Cilantro Tartar Sauce
- 1 cup mayonnaise
- 1⁄3 cup chopped cilantro
- 1 tablespoon lime juice
- 2 tablespoons capers, plus a little caper juice
- 1 small jalapeno pepper, minced (with seeds, if desired)
For The Fish
- 1 1⁄4-1 1⁄2 lbs cod fish fillets, tilapia fillets (or other firm fish) or 1 1⁄4-1 1⁄2 lbs mahi mahi fillets (or other firm fish)
- 1 cup fish-fry coating mix
- 1⁄3 cup all-purpose flour
- 1⁄4 teaspoon ground red pepper or 1⁄4 teaspoon cayenne
- 1⁄2 teaspoon chili powder
- ground black pepper
- about 1 cup peanut oil or vegetable oil
- 12 (6 inch) flour tortillas, warmed in the microwave
- 2 cups finely shredded cabbage
- 4 green onions, thinly sliced
- 1 avocado, halved, pitted and diced
- To make the Cilantro Tartar Sauce: In a small bowl, combine mayonnaise, cilantro, lime juice, capers and jalapeno. Cover and refrigerate up to 1 day.
- For the Fish: Preheat the oven to 300 degrees. Rinse and pat dry the fillets. Cut into 2-by-1-inch pieces.
- In a bowl, mix the coating mix with 1/2 - 3/4 cup water. The batter should be very thin, like pancake batter. On a shallow dish or pie plate, mix flour, cayenne, chili powder and salt and black pepper to taste.
- Pour oil into a large nonstick skillet to a depth of at least 1/4 inch. Place over medium-high heat.

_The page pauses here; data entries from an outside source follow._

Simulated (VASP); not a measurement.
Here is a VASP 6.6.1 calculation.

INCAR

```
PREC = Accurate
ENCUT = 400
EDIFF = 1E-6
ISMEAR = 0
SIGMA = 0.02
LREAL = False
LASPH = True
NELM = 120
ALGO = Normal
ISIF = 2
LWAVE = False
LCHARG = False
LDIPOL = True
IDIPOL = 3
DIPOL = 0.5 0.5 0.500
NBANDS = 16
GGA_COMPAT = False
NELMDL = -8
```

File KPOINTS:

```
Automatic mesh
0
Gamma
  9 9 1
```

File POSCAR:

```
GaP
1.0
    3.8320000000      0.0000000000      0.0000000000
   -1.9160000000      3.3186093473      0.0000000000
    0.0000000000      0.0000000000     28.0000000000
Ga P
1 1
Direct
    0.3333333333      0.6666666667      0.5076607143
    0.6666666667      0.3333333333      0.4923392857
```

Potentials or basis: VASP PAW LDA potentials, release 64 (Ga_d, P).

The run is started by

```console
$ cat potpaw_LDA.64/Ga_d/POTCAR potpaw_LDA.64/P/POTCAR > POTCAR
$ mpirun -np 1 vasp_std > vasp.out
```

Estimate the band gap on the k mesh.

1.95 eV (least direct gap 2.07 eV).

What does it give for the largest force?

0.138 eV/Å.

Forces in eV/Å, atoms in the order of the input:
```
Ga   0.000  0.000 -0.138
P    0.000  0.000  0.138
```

- When oil is hot, fry fish. Working in batches, dredge several pieces of fish in the flour mixture and then dip into the batter, allowing the excess batter to drip off. Place in the hot oil and fry on all sides until browned, about 5 - 6 minutes. Transfer to a baking sheet and place in the oven to keep the fish hot. Repeat with remaining fish.
- To assemble, place some cabbage on each warm tortilla. Top with 2 - 3 pieces of fish and a dollop of tartar sauce. Garnish with green onions and diced avocado.